“They fought back hard,” said Brian Ross.
It was Friday afternoon, and Mr. Ross, the chief investigative correspondent for ABC News, was on the phone with The Observer. He was discussing NBC’s preemptive response to his latest story—set to air that night on ABC’s 20/20—which would raise troubling questions about Dateline NBC’s hit show, To Catch a Predator.
The buzzy Predator, in which Dateline investigators, working with law enforcement officials, conduct sting operations designed to expose and arrest potential child molesters, has turned into a surprise hit among NBC’s struggling prime-time lineup. Now Ross was readying an investigative report that aimed to shine a spotlight on Dateline’s sometimes questionable methods.

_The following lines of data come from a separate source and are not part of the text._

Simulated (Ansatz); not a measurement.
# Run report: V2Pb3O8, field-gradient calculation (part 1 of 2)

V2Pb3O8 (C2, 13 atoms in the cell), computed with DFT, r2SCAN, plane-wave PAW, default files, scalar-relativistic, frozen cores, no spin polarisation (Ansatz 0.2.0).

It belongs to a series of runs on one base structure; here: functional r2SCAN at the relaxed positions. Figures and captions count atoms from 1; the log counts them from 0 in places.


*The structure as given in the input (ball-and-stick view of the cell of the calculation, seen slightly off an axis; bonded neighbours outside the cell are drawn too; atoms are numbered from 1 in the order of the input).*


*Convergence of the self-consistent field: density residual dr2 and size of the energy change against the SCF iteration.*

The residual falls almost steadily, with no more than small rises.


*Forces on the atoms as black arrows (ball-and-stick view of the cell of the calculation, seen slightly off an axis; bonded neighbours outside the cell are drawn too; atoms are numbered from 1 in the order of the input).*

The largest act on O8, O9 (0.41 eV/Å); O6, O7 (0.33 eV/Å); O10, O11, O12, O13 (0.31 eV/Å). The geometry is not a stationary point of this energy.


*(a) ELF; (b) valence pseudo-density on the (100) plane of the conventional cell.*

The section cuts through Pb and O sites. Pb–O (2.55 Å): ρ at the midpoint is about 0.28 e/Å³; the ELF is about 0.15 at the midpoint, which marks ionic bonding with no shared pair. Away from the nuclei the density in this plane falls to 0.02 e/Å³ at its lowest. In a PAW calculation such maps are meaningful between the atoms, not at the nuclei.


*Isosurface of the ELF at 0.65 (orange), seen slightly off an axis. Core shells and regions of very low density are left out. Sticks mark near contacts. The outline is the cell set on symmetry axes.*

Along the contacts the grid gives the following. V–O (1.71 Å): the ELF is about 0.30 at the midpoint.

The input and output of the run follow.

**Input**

For weeks, said Mr. Ross, NBC producers and executives had declined to comment for his piece. Then, last Wednesday, NBC News president Steve Capus had publicly questioned Mr. Ross’ motives in an interview with USA Today. “I chalk this up to the usual network silly competitiveness, in a territory that deserves much more of a serious handling,” Mr. Capus told the paper. “The competitive wars right now are at a very high level. That’s fueling this.”
To NYTV, Mr. Ross batted down Capus’s implication. “Implicit in that was that we’re all in a club and we shouldn’t criticize or report on each other,” said Mr. Ross. “I don’t think that’s the way you should operate. It’s like the blue wall of silence with cops.”
Mr. Ross had never watched an episode of To Catch a Predator until this summer. But he grew interested in the story when a group of fellow reporters alerted him to the tragedy surrounding a sting operation that the show, coordinating with local police, had carried out in Murphy, Texas, outside of Dallas. During filming, one of the operation’s targets had committed suicide rather than face exposure on national television. To make matters worse, the local prosecutor eventually dropped all charges against all 23 would-be pedophiles caught on camera, citing flaws in the joint NBC/police investigation.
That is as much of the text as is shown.